Worm Farm

One of Max’s favorite things to do in the spring is to dig up worms. He’s been doing it for as long as I can remember. In years past, he would dig the worms up, collect them in a cup filled with dirt and after a few days, the worms would either drown because he added too much water, or they would dry up and die because he didn’t add enough water. So this year, I started doing some reading and discovered that a great way to keep worms skin moist (which they need in order to breathe), is by setting shredding newspaper. The newspaper remains moist, but not soaked, so it provides a nice environment for the worms.

After reading about the newspaper, I followed a couple of related links, and found out about something called worm farms and worm tea. Essentially what a worm farm is, is a series of containers stacked on top of one another, to make a sort of compost heap. Some people use wood crates, some people use metal trash cans, but the most common material seems to be either Styrofoam coolers or plastic storage bins.

The weather here has remained unseasonably cool, so there haven’t been a lot of worms yet. I thought it would be good to try a small worm farm at first, so yesterday I went to Target and got a couple of small, plastic, shoe box sized storage bins. I thought it would be right up Max’s alley, so after dinner, we got out the bins and started constructing our mini worm farm out in the garage.

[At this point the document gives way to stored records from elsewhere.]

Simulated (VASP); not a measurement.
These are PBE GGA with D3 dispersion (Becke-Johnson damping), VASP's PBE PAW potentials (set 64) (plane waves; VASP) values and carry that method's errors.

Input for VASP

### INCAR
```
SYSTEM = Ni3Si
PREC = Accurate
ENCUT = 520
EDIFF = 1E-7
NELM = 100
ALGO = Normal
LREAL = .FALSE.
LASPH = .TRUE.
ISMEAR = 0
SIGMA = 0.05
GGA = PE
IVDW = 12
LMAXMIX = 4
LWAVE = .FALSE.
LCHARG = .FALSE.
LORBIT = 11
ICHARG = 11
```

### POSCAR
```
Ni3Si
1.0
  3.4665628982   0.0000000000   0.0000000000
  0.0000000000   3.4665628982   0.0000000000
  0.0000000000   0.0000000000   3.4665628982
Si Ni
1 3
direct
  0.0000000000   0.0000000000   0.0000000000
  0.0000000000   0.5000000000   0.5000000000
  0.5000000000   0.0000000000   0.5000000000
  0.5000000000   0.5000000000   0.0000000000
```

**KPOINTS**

We began by drilling a series of small 3/8 inch holes in the bottom of the bin. This provides drainage so that excess water can drip into the bin below it. Then we drilled the same pattern of holes on the lid. This is to provide oxygen to the worms. Next, we took some pieces of newspaper and shredded them in our paper shredder. This makes nice, uniform pieces of paper to act as the bedding for the worms. Then we sprinkled a little organic potting soil on top of the newspaper and added a 2nd layer of shredded newspaper. Then we added some of the worms that we had caught over the past week. We sprinkled some dry oats on top, then we took a spray bottle and moistened everything inside. Finally, we added a piece of moist corrugated cardboard on top of the paper bedding. Then we placed our worm farm, inside of a second bin of the same size. This bin remained whole, with no holes drilled in it. This will catch any of the debris that falls through the small drainage holes.

Now on a large scale worm farm, it can accommodate hundreds, even thousands of worms. So far we only have about two dozen in our small scale farm. In a larger scale worm farm, you are supposed to add table scraps like coffee grinds, shredded vegetables, and ground up egg shells. This acts as food for the worms. They break it down, and it turns into compost. Worm tea is produced, which is a nutrient rich liquid that is formed as the carbon based objects like the newspaper, table scraps, cardboard etc get broken down. Over time, the food scraps and paper break down and make nutrient rich soil as well. It’s supposed to be great to use in house plants, and with vegetable and herb gardens. And worms reproduce rather quickly, so if you had hundreds of worms, as the older ones die off, you should have a steady supply of new ones. So all you have to do is keep adding more table scraps and newspaper, occasionally moisten things up, and the worms do the rest of the work.

I don’t think we will be able to collect enough worms to fill a large 10 gallon storage bin, so we will probably order some worms online and have them shipped. Plus, we can order a variety of different worms (red wigglers, super red worms, nightcrawlers and euro red wigglers), which I think Max would enjoy observing. The weather is supposed to finally warm up over the weekend, so as we collect more worms, we’ll keep adding them to our mini worm farm for now. If things go well with it, then I may order some worms online and construct a larger scale worm farm.

I was concerned about the smell and attracting bugs, but all the articles I read online say that as long as you bury the scraps of food and don’t let it linger at the top, there are no problems with smell or attracting unwanted bugs. I think it will be a fun experiment for Max and I to do over the spring and summer months.